Rating the New Fall Shows: The CW Gives Us a ‘Dynasty’ Reboot, Plus ‘Black Lightning’

The CW unveiled its new fall schedule on Thursday. The already hyped addition to its extensive superhero lineup — Black Lightning — has been held back until midseason, but we do have a trailer for it. This leaves the network with a scant two new fall shows, a reworking of Dynasty and the military drama Valor. Let’s look at the trailers and see what we think.

Dynasty is a full-on reworking of the 1980s original. Here, Blake Carrington is played by nighttime-soap vet Grant Show. His newlywed wife is Cristal (Nathalie Kelley), as opposed to Linda Evans’s Crystal. And sliding into the show’s villain slot once occupied by Joan Collins is Elizabeth Gillies (Sex & Drugs & Rock & Roll) as Fallon Carrington. As the trailer says, “Welcome to the 1% of the 1%.”

“He’s given me the COO position.” “That job was supposed to be mine!” Riipppp!! Given that Dynasty is being overseen by Josh Schwartz and Stephanie Savage (Gossip Girl; The OC), I think we can assume this show will have a certain narrative drive, coherence, and clever knowingness. It’s just a matter of seeing whether the new Dynasty can sustain itself with absorbingly amusing plots.

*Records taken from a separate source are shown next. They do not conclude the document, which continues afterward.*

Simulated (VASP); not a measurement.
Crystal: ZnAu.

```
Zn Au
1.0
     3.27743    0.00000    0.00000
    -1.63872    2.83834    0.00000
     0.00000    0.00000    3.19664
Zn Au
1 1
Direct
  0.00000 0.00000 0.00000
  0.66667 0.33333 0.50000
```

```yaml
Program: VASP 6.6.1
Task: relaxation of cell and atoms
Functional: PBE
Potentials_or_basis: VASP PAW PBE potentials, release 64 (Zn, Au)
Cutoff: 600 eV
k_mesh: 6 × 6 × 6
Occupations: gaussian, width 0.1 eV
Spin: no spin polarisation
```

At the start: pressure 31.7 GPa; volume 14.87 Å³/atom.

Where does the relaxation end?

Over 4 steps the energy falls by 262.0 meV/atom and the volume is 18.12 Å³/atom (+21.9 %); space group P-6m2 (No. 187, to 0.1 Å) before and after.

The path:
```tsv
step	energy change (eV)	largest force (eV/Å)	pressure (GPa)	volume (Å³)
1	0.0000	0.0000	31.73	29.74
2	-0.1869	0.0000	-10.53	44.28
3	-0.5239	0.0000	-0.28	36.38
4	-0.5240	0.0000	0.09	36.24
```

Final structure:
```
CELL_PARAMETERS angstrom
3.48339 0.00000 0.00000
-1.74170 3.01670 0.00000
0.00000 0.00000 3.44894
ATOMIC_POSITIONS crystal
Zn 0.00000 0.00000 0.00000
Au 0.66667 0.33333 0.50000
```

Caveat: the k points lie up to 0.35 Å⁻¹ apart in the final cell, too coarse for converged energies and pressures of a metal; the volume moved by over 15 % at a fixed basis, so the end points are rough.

Valor is about some U.S. Army helicopter pilots who went on a top-secret mission to Somalia. A couple of soldiers are taken prisoner, and of the ones who returned, a few seem to be hiding secrets. Add a government official whose ostensible mission is to bring home the POWs but who is suspected of shady behavior and you’ve got one complicated little show.

Featuring dialogue like, “I almost lost you over there — I don’t want you in the cockpit if you’re not ready,” and one soldier looking at another soulfully and saying, “We lied on our debriefs” (twice!), it makes me wonder if Valor is going to be more trouble than it’s worth.

I thought I’d reached my limit on network superhero shows, but I have to say, Black Lightning looks darned intriguing. Cress Williams plays a man who’s a school principal by day and a jolting hero at night.

I like the notion that Black Lightning isn’t a kid, but rather a middle-aged dad. (And one whose daughters are … also superpowered? It’s implied, but now shown, in the trailer.) It also adds to my interest that the character is a black man — there are few interesting black superheroes on TV — and that his initial foe seems not to be a supervillain, but a street gang called The One Hundred. (As opposed to the CW show The 100.) Count me in for this.